Day 2: Python for DS Introduction

Finishing some setup

Reading for Comprehensions VS. Reading for Reference

  • How do we use the readings in this class?

Reading is the secret! Careful reading of material provided will bless you now and in the long run.

Read 500 pages like this every day. That’s how knowledge works. It builds up, like compound interest. All of you can do it, but I guarantee not many of you will do it.

-Warren Buffett

In an interactive chunk run the following.

import sys
!{sys.executable} -m pip install numpy pandas scikit-learn altair

Because VS Code fixed all the problems that I have historically had with pip. It just works now and is the method our students have been taught in CSE 110 and CSE 111.

Can we practice making a chart in Altair with VS Code?
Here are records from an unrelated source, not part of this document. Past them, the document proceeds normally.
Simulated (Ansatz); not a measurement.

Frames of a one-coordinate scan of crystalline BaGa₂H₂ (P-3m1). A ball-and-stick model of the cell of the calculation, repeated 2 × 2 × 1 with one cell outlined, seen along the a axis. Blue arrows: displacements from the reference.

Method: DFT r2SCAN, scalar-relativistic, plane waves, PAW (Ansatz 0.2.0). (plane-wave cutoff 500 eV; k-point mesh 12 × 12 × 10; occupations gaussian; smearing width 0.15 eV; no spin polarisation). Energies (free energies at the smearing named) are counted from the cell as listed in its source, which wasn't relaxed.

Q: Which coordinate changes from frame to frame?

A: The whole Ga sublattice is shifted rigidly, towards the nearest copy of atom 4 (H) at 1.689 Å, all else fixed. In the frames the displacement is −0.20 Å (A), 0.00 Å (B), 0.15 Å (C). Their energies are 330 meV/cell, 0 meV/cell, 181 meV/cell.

Let’s review the power of Python Interactive

Setting up your script

A good data science .py script will have packages and data loaded at the top. Usually you have a few short commented sentences that descibe the script purpose.

# %%
# import pandas, altair, numpy
import pandas as pd
import altair as alt
import numpy as np

# %%
# load data
# handgrenade data https://github.com/byuidatascience/data4soils/blob/master/data-raw/cfbp_handgrenade/cfbp_handgrenade.csv

url = 'https://github.com/byuidatascience/data4soils/raw/master/data-raw/cfbp_handgrenade/cfbp_handgrenade.csv'

dat = pd.read_csv(url)

  1. Encode the row and column to the axes.
  2. Color the hmx points using the ‘goldorange’ color scheme.
  3. Use mark_square() and make the square sizes 500.
  1. Encode the x-axis as binned.
  2. Encode the y-axis as counts.
  3. Configure the title to a fontSize of 20.
  4. Use properties to place the title.